This trend continues in other veins. After the Vegas shooting, Politico found that even a plurality of Republicans supported more strict gun control laws. A month later, Gallup said the majority of Americans agreed.

This was a very low bar to clear, since virtually any response would technically qualify as “more strict.” But instead nothing happened.

When people can’t cite popular backing for their policies, they cast around for other fountainheads of perceived authority. Jesus is a popular choice: Preacher Paula White says Donald Trump was “raised up by god” to be president. A convenient endorsement if the popular vote eludes you.

The US Constitution is another go-to. The Second Amendment doesn’t define what it means by “the right to bear arms”  in very particular terms, but gun people will tell you that it always means the opposite of whatever new protocol the rest of us want to enforce.

 

Women's March Satanism

Original Women’s March, 1935. (I don’t know what they’re doing, but I’m sad I wasn’t there.)

In fact, the Second Amendment very much resembles a holy text, in that people can read seemingly anything they want in it.

And Satanism seems to have what you might call a cultural aversion to majorities. Identifying with a popular movement risks falling prey to “herd mentality”—or so we’re told. In practice I find this a vaguely defined term, most often leveled at people and political movements that the accuser just doesn’t like. (Lot of that going around.)

Contrarily, I think something like the Women’s March—which I joined a few Satanic SF members at on Saturday—has a handy application for groups like ours. Humans, as primates, don’t form herds. But we do form communities, which is both natural and useful.

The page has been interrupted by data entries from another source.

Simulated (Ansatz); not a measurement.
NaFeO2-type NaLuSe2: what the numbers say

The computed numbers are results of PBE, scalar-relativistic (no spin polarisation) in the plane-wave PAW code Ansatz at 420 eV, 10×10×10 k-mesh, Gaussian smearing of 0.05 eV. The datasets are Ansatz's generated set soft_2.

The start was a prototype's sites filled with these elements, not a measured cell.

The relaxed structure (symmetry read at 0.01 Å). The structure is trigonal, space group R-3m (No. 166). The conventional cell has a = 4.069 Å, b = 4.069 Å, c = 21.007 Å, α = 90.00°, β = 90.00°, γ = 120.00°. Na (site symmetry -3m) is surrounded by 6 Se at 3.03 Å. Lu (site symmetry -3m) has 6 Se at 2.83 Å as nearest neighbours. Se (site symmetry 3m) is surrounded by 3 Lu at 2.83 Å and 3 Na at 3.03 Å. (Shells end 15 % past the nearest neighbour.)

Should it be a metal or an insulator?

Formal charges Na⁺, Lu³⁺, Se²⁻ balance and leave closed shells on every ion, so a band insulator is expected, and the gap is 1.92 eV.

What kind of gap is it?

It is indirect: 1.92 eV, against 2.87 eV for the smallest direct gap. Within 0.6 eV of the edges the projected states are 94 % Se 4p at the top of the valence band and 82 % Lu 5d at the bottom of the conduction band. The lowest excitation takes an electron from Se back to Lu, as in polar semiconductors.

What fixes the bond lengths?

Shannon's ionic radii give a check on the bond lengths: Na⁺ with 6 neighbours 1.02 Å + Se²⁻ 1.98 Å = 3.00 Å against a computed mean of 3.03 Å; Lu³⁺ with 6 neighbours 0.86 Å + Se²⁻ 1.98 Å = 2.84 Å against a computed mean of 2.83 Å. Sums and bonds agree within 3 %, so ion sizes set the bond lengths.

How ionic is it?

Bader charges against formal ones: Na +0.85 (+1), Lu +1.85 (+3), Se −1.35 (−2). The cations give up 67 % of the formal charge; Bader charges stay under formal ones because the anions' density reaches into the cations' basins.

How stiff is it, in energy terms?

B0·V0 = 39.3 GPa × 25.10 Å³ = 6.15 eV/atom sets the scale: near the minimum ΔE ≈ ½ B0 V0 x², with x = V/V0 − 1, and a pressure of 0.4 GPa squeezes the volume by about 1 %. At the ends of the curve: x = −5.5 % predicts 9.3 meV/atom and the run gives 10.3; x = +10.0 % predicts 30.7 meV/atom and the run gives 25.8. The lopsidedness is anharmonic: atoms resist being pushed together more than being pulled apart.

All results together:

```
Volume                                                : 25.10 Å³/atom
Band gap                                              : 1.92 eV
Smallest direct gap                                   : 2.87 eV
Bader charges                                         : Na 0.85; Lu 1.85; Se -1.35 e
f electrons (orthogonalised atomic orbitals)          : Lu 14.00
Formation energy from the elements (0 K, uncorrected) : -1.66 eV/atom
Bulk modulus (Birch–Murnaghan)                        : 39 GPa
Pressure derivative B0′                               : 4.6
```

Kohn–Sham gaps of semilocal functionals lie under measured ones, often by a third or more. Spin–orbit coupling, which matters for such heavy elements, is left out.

“[People] try to create a social world where where you succeed and can cooperate to meet your goals,” University of Kansas psychologist Chris Crandall noted in the Journal of Personality and Social Psychology in 2016. “To create this, similarity is very useful.”

Note the language here: Likemindedness is not good. It’s not bad. It’s just a thing that happens. And a means to an end.

Anti-Satanists, anti-feminists, religious nuts, Trump worshipers, and conspiracy assholes often try to intimidate us with the assumption of normalcy. Terms like the “Moral Majority” even enshrine it.

But the crowds at the Women’s March remind us what’s true: They’re the freaks. They’re the outliers. Most people agree with us.

I’m not saying that’s a good thing per se. In America, the masses can be induced to believe some vicious things. As an endorsement, it’s ambiguous at best.

But I AM saying that it’s a true thing. It’s a fact. And, contrary to much available evidence, what’s true matters.

The other side seems to know this too. In fact, I think it very much worries them. After all, why else would they feel the need to lie about it?

 

women's march satanism

Truth be known, I stand at that intersection dressed like this every Saturday. And finally it wasn’t weird this time.